In Cottonwood Tree in Spring, O’Keeffe presents her subject in full bloom, when the cottonwoods assume a verdant green hue and develop the feathery tufts that mimic the appearance of the downy fibers. To capture the unique qualities of the tree, O’Keeffe employs a full range of brushwork, carefully delineating the contours of the branches with bold and precise strokes yet also adopting a more painterly expression to emphasize the delicate quality of the velvety seeds. She layers the pigment onto her canvas with broad strokes and quick daubs of pigment, an active manner of execution that simultaneously recalls the paintings Monet created near the end of his storied career yet also finds similarities with the gestural approach of Abstract Expressionists such as Clyfford Still (Fig. 3) and Joan Mitchell (Fig. 4). O’Keeffe’s dynamic handling of the medium combines with her rich palette of softly modulated tones to subtly evoke the play of light and shadow on the delicate surface of the cottonwood seeds, while also imbuing the canvas with a vibrancy that conveys the lush fecundity of the season.

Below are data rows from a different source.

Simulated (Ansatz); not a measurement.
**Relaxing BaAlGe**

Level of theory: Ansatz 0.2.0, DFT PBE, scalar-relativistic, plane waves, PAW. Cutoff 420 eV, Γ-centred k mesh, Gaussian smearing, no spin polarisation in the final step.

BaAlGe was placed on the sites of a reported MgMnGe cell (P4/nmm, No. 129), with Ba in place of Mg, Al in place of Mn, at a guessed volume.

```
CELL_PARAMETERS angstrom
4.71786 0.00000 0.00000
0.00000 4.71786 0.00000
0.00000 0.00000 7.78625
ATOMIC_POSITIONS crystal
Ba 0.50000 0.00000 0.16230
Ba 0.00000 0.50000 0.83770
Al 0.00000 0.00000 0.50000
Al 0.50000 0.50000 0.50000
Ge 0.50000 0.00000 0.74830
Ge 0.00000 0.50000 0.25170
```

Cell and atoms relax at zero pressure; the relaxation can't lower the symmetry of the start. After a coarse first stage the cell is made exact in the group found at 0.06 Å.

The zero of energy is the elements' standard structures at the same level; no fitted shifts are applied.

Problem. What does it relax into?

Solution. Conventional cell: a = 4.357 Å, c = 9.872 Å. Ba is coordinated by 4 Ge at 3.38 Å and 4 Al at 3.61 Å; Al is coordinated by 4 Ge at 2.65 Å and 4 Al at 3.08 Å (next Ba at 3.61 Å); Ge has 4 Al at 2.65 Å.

In her characteristic treatment of botanical subjects, O’Keeffe considers the cottonwood both boldly and distinctively, challenging the conventions of realistic painting in a manner that evokes the daring vision of Paul Cézanne in the late 19th century. Approaching the elusive boundary between representation and abstraction, she fills the picture plane with its form, rejecting traditional ideas of linear space and perspective. The artist grants merely a glimpse into the larger environmental context, showing only slivers of a vivid blue sky beyond. Her approach is also reminiscent of Piet Mondrian’s engagement with this motif and his simplification and isolation of it into a nebulous grid of perpendicular horizontal and vertical lines (Fig. 5). By collapsing the space that traditionally separates an object from the viewer, O’Keeffe allows for a more directly unmediated encounter with the subject. The immersive, contemplative experience with nature that she imparts in many ways anticipates the work of Agnes Martin, a painter who was similarly inspired by the landscape of the American Southwest (Fig. 6).

Ultimately, what O’Keeffe expresses is her impression of the cottonwood as powerful and timeless, an icon that defies the fragility and impermanence that are in reality inherent to it. Indeed, O’Keeffe’s cottonwoods are among the purest examples of her intent to dissolve notions of temporality in her work. “O’Keeffe acted to suspend time,” suggests Jack Cowart, “producing art that could capture the transient. O’Keeffe made a flower, with all of its fragility, a permanent image without season, wilt or decay…In her art, fleeting effects of natural phenomena or personal emotion become symbols, permanent points of reference” (“Georgia O’Keeffe: Art and Artist,” Georgia O’Keeffe: Art and Letters, Boston, Massachusetts, 1987, p. 2).